Page MenuHomePhabricator

Create a ProofreadPage wikitext editor user script for Wikisource which uses Google Vision API to do OCR
Closed, ResolvedPublic5 Estimated Story Points

Description

Create a wikitext editor user script that adds an OCR button in the Wikitext editor. On clicking the button, the script queries the Google Vision API (via a wrapper API on Tool Labs) with the image of the book on that page (See T140037#2528369 and previous comments there). It populates the content div with the text it got back from the API.

Note that it needs to grab the content language (mw.config.get( 'wgContentLanguage' )) and pass that to the API.

See existing gadget that uses a different OCR service at https://en.wikisource.org/wiki/MediaWiki:Gadget-ocr.js.

Make sure this user script works in both the standard and enhanced edit toolbars. (See code in customiseToolbar() in https://en.wikisource.org/wiki/MediaWiki:Gadget-ocr.js.)

Event Timeline

kaldari renamed this task from Create a wikitext editor gadget for Wikisource OCR to Create a wikitext editor user script for Wikisource uses Google Vision API to do OCR.Aug 11 2016, 10:57 PM
kaldari updated the task description. (Show Details)

When you say "wikitext editor", which of them do you mean? I'm assuming the modified WikiEditor integrated into ProofreadPage?

When you say "wikitext editor", which of them do you mean? I'm assuming the modified WikiEditor integrated into ProofreadPage?

Yep, modified wikitext editor on ProofreadPage.

Jdforrester-WMF renamed this task from Create a wikitext editor user script for Wikisource uses Google Vision API to do OCR to Create a ProofreadPage wikitext editor user script for Wikisource which uses Google Vision API to do OCR.Aug 15 2016, 4:24 PM
Jdforrester-WMF added a project: ProofreadPage.
DannyH set the point value for this task to 5.Aug 30 2016, 5:43 PM
kaldari updated the task description. (Show Details)

I've started a draft of this script at https://en.wikisource.org/wiki/User:Samwilson/GoogleOcr.js (with a different coloured icon to the existing OCR button).

Samwilson moved this task from Ready to In Development on the Community-Tech-Sprint board.

Is there any established method of indicating progress for toolbar buttons, for processes that take some time? At the moment, my script is using e.g. mw.notify( mw.message( 'google-ocr-request-sent' ) ); and I'm going to make it disable both the button and the main text box for the duration of the request. But perhaps there's already a system for this sort of thing?

@Samwilson: Not that I know of. Typically toolbar button functions are more or less instant, so there probably isn't anything built in.

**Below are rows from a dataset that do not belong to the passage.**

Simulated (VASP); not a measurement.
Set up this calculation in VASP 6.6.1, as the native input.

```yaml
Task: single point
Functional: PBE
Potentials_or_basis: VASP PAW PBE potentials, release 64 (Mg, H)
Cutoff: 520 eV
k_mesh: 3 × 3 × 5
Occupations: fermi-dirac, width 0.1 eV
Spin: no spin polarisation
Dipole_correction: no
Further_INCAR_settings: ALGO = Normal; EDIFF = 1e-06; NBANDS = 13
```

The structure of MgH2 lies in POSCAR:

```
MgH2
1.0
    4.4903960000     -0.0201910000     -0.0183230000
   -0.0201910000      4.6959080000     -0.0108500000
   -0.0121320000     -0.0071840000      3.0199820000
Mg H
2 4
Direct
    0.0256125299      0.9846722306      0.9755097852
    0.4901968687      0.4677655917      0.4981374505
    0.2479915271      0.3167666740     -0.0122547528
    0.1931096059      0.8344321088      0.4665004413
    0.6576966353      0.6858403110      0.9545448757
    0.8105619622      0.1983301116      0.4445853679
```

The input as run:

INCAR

What are your thoughts on the placement of the button? The existing gadget adds the OCR button in the main toolbar, but it looks like your script adds it to the Proofread tools submenu. Do you think folks will find it there?

@kaldari: Okay, well I'll carry on with a custom spinning gif and message box. :) Seems to work. @Bodhisattwa mentioned that it'd be cool to have a progress bar, which I quite agree—I think it's a bit too tricky for now though. :(

And yeah, I wasn't sure about the toolbar placement. I feel like it belongs more in the 'proofread tools' submenu, but yeah perhaps it's a bit hard to find. I also figured that although people are unlikely to have both gadgets loaded at the same time, if they do then that first bit of the toolbar might get stretched a bit far with these double-width icons.

Am I on the right track with the system messages? I haven't created any yet (on EN or elsewhere), just listing them at Wikisource:Google OCR. Is it worth adding default (English) messages, so at least something is displayed?

@Samwilson: Ultimately, any given wiki should only have 1 of the 2 gadgets available (basically wikisource languages that are supported by Google OCR API, but not phetools/Tesseract), so I don't think having 2 buttons on the same toolbar will be an issue. Personally, I would favor having the new gadget also be in the main toolbar so that it is easy to find and the placement is consistent between wikis.

@kaldari: cool, good point. I've moved the button back to the main section. The message-loading is working correctly too.

The script now lives at https://wikisource.org/wiki/Wikisource:Google_OCR/script.js (and its previous locations are redirects or have been fixed to load it from there). I've run it through jshint and it only complains about the multi-line string concatenation... any suggestions for better form there?

Or other things that look bad? Like inline CSS; should that be pulled out into a stylesheet?

@Samwilson: There are a couple of coding conventions that I would normally hold you to if it were MediaWiki code, but since it's only a gadget I don't think we have to be too strict. I'll leave them up to you.

First is that we normally declare all function variables at the beginning of the function:
https://www.mediawiki.org/wiki/Manual:Coding_conventions/JavaScript#Declarations

Second is that we normally document parameters and return values of functions:
https://www.mediawiki.org/wiki/Manual:Coding_conventions/JavaScript#Documentation_comments

I wouldn't worry about the multi-line strings or inline styles (which are minimal).

Thanks @kaldari :-)

I've fixed documentation and variable declarations up a bit, and switched to constructing HTML with jQuery.